One of the more popular trends that we have seen over the last couple of years is day trading. This method of buying and selling financial securities in a short amount of time for a profit is making ripples across financial markets. Many people have started to day trade to make extra cash on the side of their current jobs. Also, people that do not work, like college students, have started day trading for fun. If you have done any day trading, you should be wondering how it will affect your taxes. Here we will detail everything you need to know about day trading income tax.
What even is day trading?
Day trading is a pretty simple concept. This method of investing is when you open and close a financial position in the stock market within a 24 hour period. If you buy a stock in the morning and sell it by market close, then this is day trading. Day trading can be extremely profitable, however there are also some risks to consider.
Many day trader’s do not look at how profitable a company is, or care about long term results. Instead they look at trading history and trends to predict the stock’s next move. They use something called technical analysis which can help you forecast if a stock is going to move up or down.

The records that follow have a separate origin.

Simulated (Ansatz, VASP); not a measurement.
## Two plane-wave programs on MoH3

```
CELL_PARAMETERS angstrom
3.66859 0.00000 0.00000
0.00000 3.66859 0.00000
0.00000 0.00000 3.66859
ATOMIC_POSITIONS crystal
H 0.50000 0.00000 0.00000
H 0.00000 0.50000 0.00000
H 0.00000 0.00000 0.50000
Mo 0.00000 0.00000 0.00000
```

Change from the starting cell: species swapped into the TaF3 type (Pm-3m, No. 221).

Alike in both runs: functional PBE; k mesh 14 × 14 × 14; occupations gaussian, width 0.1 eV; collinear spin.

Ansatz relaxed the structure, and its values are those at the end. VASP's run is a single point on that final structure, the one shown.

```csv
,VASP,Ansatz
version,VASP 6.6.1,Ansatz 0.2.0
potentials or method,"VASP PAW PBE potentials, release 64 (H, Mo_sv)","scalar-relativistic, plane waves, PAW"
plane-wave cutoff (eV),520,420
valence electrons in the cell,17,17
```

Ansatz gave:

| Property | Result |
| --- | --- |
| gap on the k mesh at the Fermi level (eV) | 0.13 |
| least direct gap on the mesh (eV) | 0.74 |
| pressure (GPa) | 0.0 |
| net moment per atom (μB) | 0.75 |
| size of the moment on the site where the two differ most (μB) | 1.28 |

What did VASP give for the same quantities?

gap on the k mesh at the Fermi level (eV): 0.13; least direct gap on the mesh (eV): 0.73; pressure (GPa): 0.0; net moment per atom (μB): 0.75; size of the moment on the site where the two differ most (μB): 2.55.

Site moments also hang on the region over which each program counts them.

Details of Day Trading Income Tax
Day trading will have an impact on your taxes. There really is no way to get around paying taxes on any day trading profit.
If you have held an asset for less than a year, which is the case with any day trader, then you must pay the IRS. It does not matter what type of financial security you held either. You can have held stocks, bonds, mutual funds, or more. If you make any sort of gain on a short term position, you will have to pay taxes on it.
You may even get put into a new tax bracket if you are making some series income on the side. If this is the case, then you will have to pay even more taxes.
If you are day trading and are making a decent amount of money, you really should be planning ahead. Depending on how much profits you earn from day trading, you could owe several hundred or several thousand dollars to the IRS. Getting lucky in the stock market unfortunately always comes with a price.
The best advice we can give you is to do your research and due diligence. You can do this by reading up on tax laws and understand how your gains will be perceived by the IRS. Even if you’re a trader full-time, the government doesn’t consider your profit earned income. This means you will get around the self-employed tax that freelancers dread. However you will have to pay investment income and capital gains tax.
For someone with a limited investment history, the tax liability can exceed their profit. This is why planning ahead and investing wisely is so crucial. It doesn’t just help you earn more in the short-term but also ensures you’ll keep your income in the long-run. If you get put into a higher tax bracket you may want to use overlooked tax deductions to lower your taxable income.
Day Trading Income Tax – Summary
Day trading can be a fun way to make some extra money on the side of your regular job. It can even be lucrative enough so that you do it full time to support yourself. Either way, you are going to have to pay taxes on the profits you earn. Short term capital gains are usually taxed at your normal income tax rate. This is different than long term capital gains (gains earned on investments held for more than a year). Long term capital gains are taxed differently and are usually under 15%.
There is a lot to know about day trading income tax. If you have any questions be sure to reach out to your accountant. At the end of the day, the day trading income you make may end up costing you more in taxes then it is worth.